2014-07-11

Leah Park Fierro spent years working as a pastry chef for major hotels before striking it out on her own and opening a shop selling one of her favorite foods: cheese.

by RUTH KIM

The signs were there at a young age: sneaking Kraft singles into the rice cooker and waiting for the cheese to seep into the crevices of the bap; craving the cheese enchiladas from Koreatown’s El Cholo every birthday since she was 5 years old; and to this day, eating room-temperature juk, or rice porridge, side-by-side with cubes of cheddar. Leah Park Fierro was destined to become a cheesemonger.

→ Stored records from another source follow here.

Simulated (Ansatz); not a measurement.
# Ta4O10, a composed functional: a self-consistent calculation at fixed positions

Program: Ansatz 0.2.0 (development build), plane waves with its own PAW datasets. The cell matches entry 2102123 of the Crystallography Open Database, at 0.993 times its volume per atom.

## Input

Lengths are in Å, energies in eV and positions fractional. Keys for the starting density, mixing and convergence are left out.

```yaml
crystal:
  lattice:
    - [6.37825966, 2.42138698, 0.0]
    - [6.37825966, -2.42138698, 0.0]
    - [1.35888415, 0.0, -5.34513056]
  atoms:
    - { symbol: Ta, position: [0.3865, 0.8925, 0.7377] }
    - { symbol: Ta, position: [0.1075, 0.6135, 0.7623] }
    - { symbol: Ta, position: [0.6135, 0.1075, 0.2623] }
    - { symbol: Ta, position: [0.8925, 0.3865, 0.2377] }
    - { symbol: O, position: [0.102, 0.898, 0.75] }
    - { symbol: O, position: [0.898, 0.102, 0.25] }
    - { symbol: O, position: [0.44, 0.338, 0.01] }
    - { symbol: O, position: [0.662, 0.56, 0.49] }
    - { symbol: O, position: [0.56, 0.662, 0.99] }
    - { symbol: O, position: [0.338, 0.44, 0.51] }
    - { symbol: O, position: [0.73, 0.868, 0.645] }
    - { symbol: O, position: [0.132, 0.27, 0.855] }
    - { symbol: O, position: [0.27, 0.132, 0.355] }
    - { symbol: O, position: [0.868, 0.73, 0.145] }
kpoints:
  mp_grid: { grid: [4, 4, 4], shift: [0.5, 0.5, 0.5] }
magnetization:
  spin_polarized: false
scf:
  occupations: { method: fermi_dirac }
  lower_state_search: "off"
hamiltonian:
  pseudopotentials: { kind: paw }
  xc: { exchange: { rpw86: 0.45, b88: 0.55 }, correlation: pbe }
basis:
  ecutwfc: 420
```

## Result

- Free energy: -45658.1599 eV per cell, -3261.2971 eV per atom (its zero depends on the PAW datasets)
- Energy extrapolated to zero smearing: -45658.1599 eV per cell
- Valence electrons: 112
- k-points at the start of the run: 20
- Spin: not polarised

“[My mother] used to tell me, ‘I can’t believe you like so much cheese, that’s so weird,’” said Fierro. “And you know, Korean moms are always like, ‘You’re fat, you’re skinny,’ so when I was young, she was always like, ‘You’re fat! It’s because you eat too much cheese!’”

The Los Angeles-born Korean American is clearly anything but overweight, but she does enjoy an envious amount of gourmet cheeses—it’s actually a job requirement. Fierro owns and runs Milkfarm, a new neighborhood cheese shop in downtown Eagle Rock, in the northeast part of Los Angeles. It offers artisanal cheeses and locally grown products, with a focus on nurturing a relationship with the surrounding community.

The brick and mortar boasts a spacious kitchen, marble countertops, floor-to-ceiling windows that welcome natural light and a huge display of cheese. The communal wooden dining table and cheeseboards in the shop were handmade by Fierro’s husband. Launched this past spring, the budding cheese shop also serves daily cut-to-order sandwiches and homemade cookies that disappear during lunch rush, and is awaiting a pending beer and wine license.

“We’ve been very blessed in getting a lot of good feedback,” said Fierro, who instinctively wipes down the counter, keeping the establishment clean and pristine. She and an employee are wearing matching bandanna headbands with their hair pulled back as a cute and clever alternative to hairnets. “[But] I’ve also realized … that you can’t please everybody. You just have to have your vision in mind and just run with it, and stay focused and on track.”



These are wise words coming from someone who’s developed a thick skin over her 15 years of work in the food industry. After Fierro, who grew up in the Southern California suburb of Monterey Park, graduated from high school in 1999, she veered off the beaten path of going to a four-year university, and instead, made plans to attend culinary school. “At that time, the food-TV craze was not very much in existence like it is now. It wasn’t very popular to think about cooking,” said Fierro.

Her mother’s reaction was predictable. “She totally flipped out because, of course, all of us are supposed to go to college, be doctors or lawyers or something,” Fierro recalled.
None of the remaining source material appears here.